Briefly played (but not very far) by Mr Creosote (2015-11-02)
I stopped playing just a few turns into the game, because it exceeded my threshold of negative points early on:
- The game tells me to increase my terminal size to 160 columns. That's larger than my laptop's screen! Being told to change my operating environment is one of my pet hates. Your games are interpreted client side, so make them universally adaptable, folks! This is like those websites back in 1997 which told you “best viewed with … at a resolution of …”.
- The game cites the laughably shallow and annoyingly pretentious movie Moon as a major influence.
- Right at the beginning, there is a huge info dump in the form of a large e-mail history which you simply have to wade through. There is no way around it; you simply have to read them all (instead of feeding the same information bit by bit to the player through her interaction with the game). To make things more annoying, the e-mails are not just displayed, but sort of slowly “typed out” on the screen (which mail program does that?). No, it doesn't change a thing that you let me change the typing speed. That is just a semi-good workaround for an issue you produced unnecessarily.
- The game insists on telling me what my character feels and thinks (instead of making me feel those things. I.e. it violates the most basic storytelling paradigm: show, don't tell.

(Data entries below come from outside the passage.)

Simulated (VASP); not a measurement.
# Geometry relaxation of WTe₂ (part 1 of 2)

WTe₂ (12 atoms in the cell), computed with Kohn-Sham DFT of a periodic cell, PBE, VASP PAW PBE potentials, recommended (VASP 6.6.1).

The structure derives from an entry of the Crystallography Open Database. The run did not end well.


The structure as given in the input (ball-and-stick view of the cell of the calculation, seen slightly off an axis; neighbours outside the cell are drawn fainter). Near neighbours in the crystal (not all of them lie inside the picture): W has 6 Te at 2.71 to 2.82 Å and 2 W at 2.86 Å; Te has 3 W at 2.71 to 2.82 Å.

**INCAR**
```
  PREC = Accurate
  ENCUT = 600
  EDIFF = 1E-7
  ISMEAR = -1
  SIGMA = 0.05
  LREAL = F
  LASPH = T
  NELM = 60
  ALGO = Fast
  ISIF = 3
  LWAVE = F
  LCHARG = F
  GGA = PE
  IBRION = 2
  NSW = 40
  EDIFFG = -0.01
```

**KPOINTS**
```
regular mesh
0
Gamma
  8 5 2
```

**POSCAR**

If you can live with all of this, there may be a good game developing from it later on. By all means, try it out and let me know! With such a large amount of choice still to pick from, my patience does not go this far.
Grandma Bethlinda's Variety Box
Played to completion by Mr Creosote (2015-11-02)
Like DiBianca's game which ran last year, this one uses a command set reduced to EXAMINE and USE. Problem is, unlike last year's game, this one is just a somewhat elaborate puzzle box without any disguise. So basically, the game has you typing U BOX repeatedly, with BOX being replaced by parts of it as you go and more buttons/cranks/etc. appear. If nothing happens using something, you just try the next one. So basically, this is solvable by just applying USE to everything available in circular fashion. This is fairly boring, sorry.
Laid Off from the Synesthesia Factory
Played to an ending by Mr Creosote (2015-11-03)
This is one of those games where you enter a command and the game will respond with a totally unrelated block of text, to make matters worse, in a pretentious writing style. After this became clear to me, I got through the rest simply typing Z. Undoubtedly, as it is always the case with this pretentious crud, some people will claim this it a “bold experiment”. Don't listen to this nonsense! It's a hat as old as the genre. I discourage everyone from wasting their time with this!
Played to an ending by Mr Creosote (2015-11-05)
For the first 30 minutes or so, I was afraid this would turn into a pure moping game (you know, where the author complains about her life in a thinly veiled autobiographical fashion). However, it did show enough craft to keep me going and after reaching the ending, I have to say this is a pretty well constructed story.
The central gimmick is that the protagonist is thrown into flashback memories where she is confronted with central decisions of her life. Depending on the player's choices, the present adapts. Also, there is the interesting motif of the house changing subtly every day illustrating the state of mind of the protagonist.
Sure, the decision points are maybe a little too unsubtle and some of the imagery maybe goes a little over the top. Also, the technical implementation is a little shallow at some points. Nevertheless, this is a worthwhile and respectable entry which I wholeheartedly recommend to the thoughtful!
Played to some endings by Mr Creosote (2015-11-09)
This is a short game about not dying in an inevitable duel. However, it is less Duel in the Snow than: moving freely through frozen time snapshots, you have to manipulate the state of things so that you will stand a chance.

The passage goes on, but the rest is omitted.